Premium/Discount vs. Tracking Error: How Are They Different Concepts?
Two numbers attached to the same fund can each look like a warning sign — one measuring how far the share price strays from what the fund actually owns, the other measuring how far the fund’s results strayed from the index it’s meant to mirror. They sound related. They are not measuring the same thing.
The short answer
A premium or discount compares an exchange-traded fund’s market price to its net asset value (NAV) — the value of its underlying holdings — at a single moment in trading. Tracking error compares the fund’s performance over time to the performance of the index it’s built to follow. One is a pricing gap that can open and close within the same trading session; the other is a performance gap that accumulates over months and years. A fund can show almost no premium or discount and still carry meaningful tracking error, or the reverse.
Market price versus net asset value
An ETF trades on an exchange the way a stock does, and its share price is set by whoever is buying and selling at that moment, not by a formula. Its NAV, meanwhile, is calculated from the current value of everything the fund holds. Under normal conditions the two stay close, because the fund’s underlying structure allows large market participants to create or redeem shares in exchange for the underlying securities, which pulls the market price back toward NAV whenever the two separate. That mechanism is what keeps most premiums and discounts small and short-lived rather than a permanent gap.
Net asset value versus the index
Tracking error is a different comparison entirely. It looks at how closely the fund’s NAV — not its market price — moves in step with the benchmark index over time. Even a fund that holds exactly the securities in its index can drift from that index’s return because of fund expenses, the timing of trades, cash held for redemptions, and dozens of smaller frictions that accumulate quietly. This gap is usually described statistically, as the variability of the difference between fund and index returns over a stretch of time, rather than as a single day’s snapshot.

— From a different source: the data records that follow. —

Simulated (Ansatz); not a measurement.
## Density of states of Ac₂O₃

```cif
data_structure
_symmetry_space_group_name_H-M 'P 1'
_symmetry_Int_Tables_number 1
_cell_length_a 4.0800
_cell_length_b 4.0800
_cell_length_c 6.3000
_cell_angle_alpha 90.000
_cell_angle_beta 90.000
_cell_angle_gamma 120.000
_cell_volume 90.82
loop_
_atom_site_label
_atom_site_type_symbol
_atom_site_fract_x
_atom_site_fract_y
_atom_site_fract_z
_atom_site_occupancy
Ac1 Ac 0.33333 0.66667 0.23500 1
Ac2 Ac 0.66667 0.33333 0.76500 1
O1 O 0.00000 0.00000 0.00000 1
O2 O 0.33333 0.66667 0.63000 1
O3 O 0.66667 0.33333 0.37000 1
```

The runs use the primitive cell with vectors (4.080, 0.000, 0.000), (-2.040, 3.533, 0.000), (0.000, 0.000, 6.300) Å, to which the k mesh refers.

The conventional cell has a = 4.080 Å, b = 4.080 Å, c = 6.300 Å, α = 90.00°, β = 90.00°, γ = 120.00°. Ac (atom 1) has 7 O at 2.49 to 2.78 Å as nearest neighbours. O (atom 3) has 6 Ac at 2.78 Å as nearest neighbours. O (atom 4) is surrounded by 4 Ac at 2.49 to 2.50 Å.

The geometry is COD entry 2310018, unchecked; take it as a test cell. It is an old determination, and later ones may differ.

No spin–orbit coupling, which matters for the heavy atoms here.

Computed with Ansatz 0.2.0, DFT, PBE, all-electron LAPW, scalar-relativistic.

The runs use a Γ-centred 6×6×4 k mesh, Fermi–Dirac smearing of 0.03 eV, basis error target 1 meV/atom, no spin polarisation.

Why the two numbers can move independently
Picture a fund that trades at a noticeable premium during one volatile afternoon because buying demand on the exchange outpaces the bid-ask spread mechanism’s ability to keep pace, then closes that gap by the next session. Measured over a full year, that same fund might track its index almost perfectly, showing very low tracking error, because the pricing hiccup was brief and didn’t affect what the fund actually owned. Now picture the opposite: a fund that trades at or extremely close to NAV nearly every day, showing almost no premium or discount, but that steadily lags its index year after year because of costs embedded in how it’s run. Tight pricing and tight tracking are separate achievements.
Why the two get confused
Both figures are usually expressed as small percentages, both can appear on the same fund summary page, and both get loosely described as the fund being “off” from where it should be. That similarity in presentation makes it easy to see one number move and assume it reflects a problem with the other. Understanding which one changed — and why — matters because the causes, and the significance, are different. A premium or discount is mostly a concern for someone buying or selling shares right now; tracking error is mostly a concern for someone evaluating whether the fund is a sound long-term way to gain exposure to that index.
What to weigh
Anyone comparing funds benefits from treating these as two separate questions rather than one. A trade-timing question — is the price I’m paying close to what the fund is actually worth right now — is answered by the premium or discount. A longer-term structural question — has this fund reliably delivered something close to its index’s return — is answered by tracking error and how consistent it has stayed across different market conditions. Keeping the two apart, rather than treating either as a general-purpose “how good is this fund” signal, leads to clearer conclusions about what’s actually going on.